Steve Beckow, a resident of Vancouver, B.C., has a very unusual pastime.  You might call him an afterlife cartographer.  A sociologist, historian, and a former member of the Immigration and Refugee Board of Canada, Beckow prefers to call himself a student of cross-cultural spirituality.  His primary interest now is in making sense of the afterlife from revelations that have come to us through various forms of mediumship, including the mediumship of the Bible and other sacred texts.  I recently had the opportunity to interview Beckow by e-mail.  Here are my questions and his answers:

Steve, what prompted your interest in charting the heavens?
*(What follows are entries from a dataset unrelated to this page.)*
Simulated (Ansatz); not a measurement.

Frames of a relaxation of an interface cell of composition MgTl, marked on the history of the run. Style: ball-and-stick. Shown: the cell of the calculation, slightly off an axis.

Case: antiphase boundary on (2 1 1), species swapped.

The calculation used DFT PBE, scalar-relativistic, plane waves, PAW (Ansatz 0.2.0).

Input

I followed what must have been a common path for my generation in the 1970s - through encounter groups, off to India, into spirituality.  At one point I spent time in a British-spiritualist development circle and at another time I had an out-of-body experience. It was these two latter influences that made me resolve to write a book on the conditions of life after death.

Other spiritual experiences and the writing projects they inspired intervened, but a few years ago.  I returned to the original promise I had made myself and, drawing on my sociological training, began to piece together a picture of life beyond physical death.

What did you find?

Well, first of all, working on the subject is a little like piecing together a gigantic jigsaw puzzle, all of whose pieces are in soft shades of blue.  It is only by nuances that one can tell the pieces apart.  For instance, the flora, buildings, and art of the Astral and Mental Planes are alike, both dazzling and indescribable. How is one to distinguish between them from an earthly standpoint?  Moreover, unlike earth, which is arranged geographically, the spirit planes are arranged hierarchically.  As Julia Ames said, “there are degrees in heaven.”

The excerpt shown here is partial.